Bikinis and fur boots covered the grimy asphalt sidewalks at the Echostage on Sept. 14, a common rave location and D.C.‘s largest concert venue.
Lying in the dark, desolate industrial parks of outer D.C. right by the Rhode Island Metro stop, resides some of the capital’s most burnt out streets and warehouses. Throughout the day, these dead end cul-de-sacs and back alleys make up a desert of cracked roads and crumbling buildings.
But once night falls, these burnt out sections of D.C. become as colorful and noisy as the Las Vegas strip itself. Colors and costumes like you would see in the Nevada desert city become all the more present as D.C.’s rave scene takes the night away.
As the line progressed into Northeast’s Echostage, security became a key element after the death of a UVA student earlier this September. Many suspected their deaths were the result of the common rave drug MDMA.
Doors opened at 8:30 p.m., the club floor was empty at first. Performers included big names such as Datsik, Doctor P, GZA, Dodge & Fuski and a few local artists as well. It was around 11 p.m. when the party of only a few hundred turned into a rave of several thousand.

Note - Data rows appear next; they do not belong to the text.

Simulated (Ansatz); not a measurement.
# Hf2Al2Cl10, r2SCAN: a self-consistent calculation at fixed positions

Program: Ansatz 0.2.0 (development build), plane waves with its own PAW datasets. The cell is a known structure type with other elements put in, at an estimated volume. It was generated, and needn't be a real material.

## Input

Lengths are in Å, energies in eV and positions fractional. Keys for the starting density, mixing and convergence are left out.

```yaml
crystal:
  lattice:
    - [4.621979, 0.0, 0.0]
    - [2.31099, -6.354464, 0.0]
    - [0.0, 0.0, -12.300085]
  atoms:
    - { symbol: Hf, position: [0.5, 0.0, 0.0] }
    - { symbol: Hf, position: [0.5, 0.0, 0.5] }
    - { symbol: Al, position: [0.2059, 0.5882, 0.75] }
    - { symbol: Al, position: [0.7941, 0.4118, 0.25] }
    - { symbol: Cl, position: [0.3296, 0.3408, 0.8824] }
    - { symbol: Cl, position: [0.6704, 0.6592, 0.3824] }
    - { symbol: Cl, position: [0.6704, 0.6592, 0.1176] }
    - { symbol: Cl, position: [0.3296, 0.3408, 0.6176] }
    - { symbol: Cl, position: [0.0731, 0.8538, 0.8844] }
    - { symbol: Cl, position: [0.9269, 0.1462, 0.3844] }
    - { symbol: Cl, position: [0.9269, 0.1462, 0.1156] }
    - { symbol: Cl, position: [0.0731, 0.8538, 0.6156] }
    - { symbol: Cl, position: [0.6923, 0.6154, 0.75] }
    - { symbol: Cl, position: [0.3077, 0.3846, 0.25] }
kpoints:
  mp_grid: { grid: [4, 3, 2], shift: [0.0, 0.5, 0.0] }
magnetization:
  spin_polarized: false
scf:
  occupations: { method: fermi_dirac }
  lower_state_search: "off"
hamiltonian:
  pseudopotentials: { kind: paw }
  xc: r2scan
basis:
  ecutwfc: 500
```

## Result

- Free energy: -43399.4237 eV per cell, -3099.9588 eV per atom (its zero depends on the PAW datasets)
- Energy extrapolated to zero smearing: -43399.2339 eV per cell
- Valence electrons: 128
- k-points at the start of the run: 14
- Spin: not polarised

Comical horse head masks, V for Vendetta Guy Fawkes face plates, multi-colored beaded mouth masks and a whole tacky wardrobe of hats and scarves took to the dance floor as it seemed Macklemore’s thrift shop generation came to life.
The music featured Trap, Dubstep and other electronic genres. Clashing with the jumbotron behind the DJ, flashes of bright and dark seizure-inducing luminosities lit up the crowd. Bright laser lights shot out into the crowd as all conversations came to silence.
Colorful glow sticks and LED tip lit gloves wildly caressed through the crowd as the music played. Among all of the bright lights the rave gloves seemed to be capturing the most attention as they mesmerized and distracted fellow dancers to appreciate the movement of exotic colors.
Throughout the night, ravers exchanged Kandi, a colorful beaded wristband that symbolizes gratitude and respect to another. The exchange of Kandi is done through a Peace, Love, Unity and Respect handshake, or PLUR, each word representing a certain hand gesture.
Throughout the night there were no signs of anger, sadness or jealousy that most would find in a regular party setting or social gathering. Other than the bass, excitement and pleasure filled the room.
It was almost like a 21st century speakeasy, hidden and ignored by the inner circle of high society, a place where one could become intoxicated by the atmosphere and other such commodities, where the weird and strange were celebrated not ignored.
Acceptance without judgment is a rare thing to find today, but it is definitely present in D.C.’s rave scene.